Lab: Replicating Dehejia-Wahba (1999) Propensity Score Matching
Replicate the classic Dehejia-Wahba (1999) propensity score matching analysis of the National Supported Work (NSW) program. Compare experimental benchmarks with observational estimates using nearest-neighbor matching, propensity score matching, and coarsened exact matching.
Overview
In this lab you will replicate one of the most influential studies in the causal inference literature. Lalonde (1986) showed that non-experimental estimators often fail to recover the experimental benchmark estimate of a job training program. Dehejia and Wahba (1999) demonstrated that propensity score matching can recover this benchmark from observational data. You will reproduce their key findings and extend the analysis with modern matching methods.
What you will learn:
- How to load and work with the classic Lalonde/NSW dataset
- How the experimental benchmark provides a ground truth for evaluating observational methods
- How to implement propensity score matching, nearest-neighbor matching, and CEM
- How to assess covariate balance before and after matching
- Why some observational comparison groups are harder to match than others
Prerequisites: Familiarity with the potential outcomes framework and propensity scores. Completion of the matching tutorial lab is recommended.

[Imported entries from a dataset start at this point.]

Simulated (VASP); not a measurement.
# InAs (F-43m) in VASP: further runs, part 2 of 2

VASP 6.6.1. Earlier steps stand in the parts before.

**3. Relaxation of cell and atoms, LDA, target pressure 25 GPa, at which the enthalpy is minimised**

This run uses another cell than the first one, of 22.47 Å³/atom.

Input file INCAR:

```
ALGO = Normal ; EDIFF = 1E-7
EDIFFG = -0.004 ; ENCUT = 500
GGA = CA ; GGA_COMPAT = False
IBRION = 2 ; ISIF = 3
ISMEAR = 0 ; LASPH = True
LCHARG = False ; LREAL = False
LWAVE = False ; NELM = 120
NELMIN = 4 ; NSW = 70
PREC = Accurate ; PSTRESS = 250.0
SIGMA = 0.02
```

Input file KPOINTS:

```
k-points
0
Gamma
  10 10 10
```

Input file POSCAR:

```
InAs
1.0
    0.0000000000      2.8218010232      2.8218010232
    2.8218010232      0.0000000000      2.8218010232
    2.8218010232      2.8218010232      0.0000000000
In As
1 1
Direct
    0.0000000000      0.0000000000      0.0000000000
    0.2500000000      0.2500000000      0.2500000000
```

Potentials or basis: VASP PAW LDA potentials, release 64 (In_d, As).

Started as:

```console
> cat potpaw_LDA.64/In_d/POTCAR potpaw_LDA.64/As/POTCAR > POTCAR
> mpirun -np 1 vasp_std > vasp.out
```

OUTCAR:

Step 1: Load the NSW Experimental Data
The NSW dataset contains earnings data for randomly assigned treatment and control groups from the National Supported Work program.
library(MatchIt)
library(cobalt)
# The Lalonde data is built into MatchIt
data("lalonde", package = "MatchIt")
# Experimental subset
nsw <- lalonde
cat("=== NSW Experimental Data ===\n")
cat("N treated:", sum(nsw$treat == 1), "\n")
cat("N control:", sum(nsw$treat == 0), "\n")
# Experimental benchmark
ate_exp <- mean(nsw$re78[nsw$treat == 1]) - mean(nsw$re78[nsw$treat == 0])
cat("Experimental ATE: $", round(ate_exp), "\n")Expected output:
=== NSW Experimental Benchmark ===
Treated: n = 185, mean RE78 = $6,349
Control: n = 260, mean RE78 = $4,555
Experimental ATE: $1,794
(Dehejia-Wahba report approximately $1,794)
| Group | N | Mean RE78 |
|---|---|---|
| NSW Treated | 185 | ~$6,349 |
| NSW Control (experimental) | 260 | ~$4,555 |
| Experimental ATE | — | ~$1,794 |
This experimental estimate serves as the benchmark against which all observational methods will be evaluated.
Step 2: Construct the Observational Dataset
Replace the experimental control group with a non-experimental comparison group drawn from the CPS or PSID.
# The MatchIt 'lalonde' dataset includes PSID/CPS-1 controls
# by default (not the experimental controls from Step 1).
# If your version uses experimental controls, download the
# CPS comparison group from: https://users.nber.org/~rdehejia/data/
data("lalonde", package = "MatchIt")
# Construct: NSW treated + non-experimental controls
nsw_treat <- lalonde[lalonde$treat == 1, ]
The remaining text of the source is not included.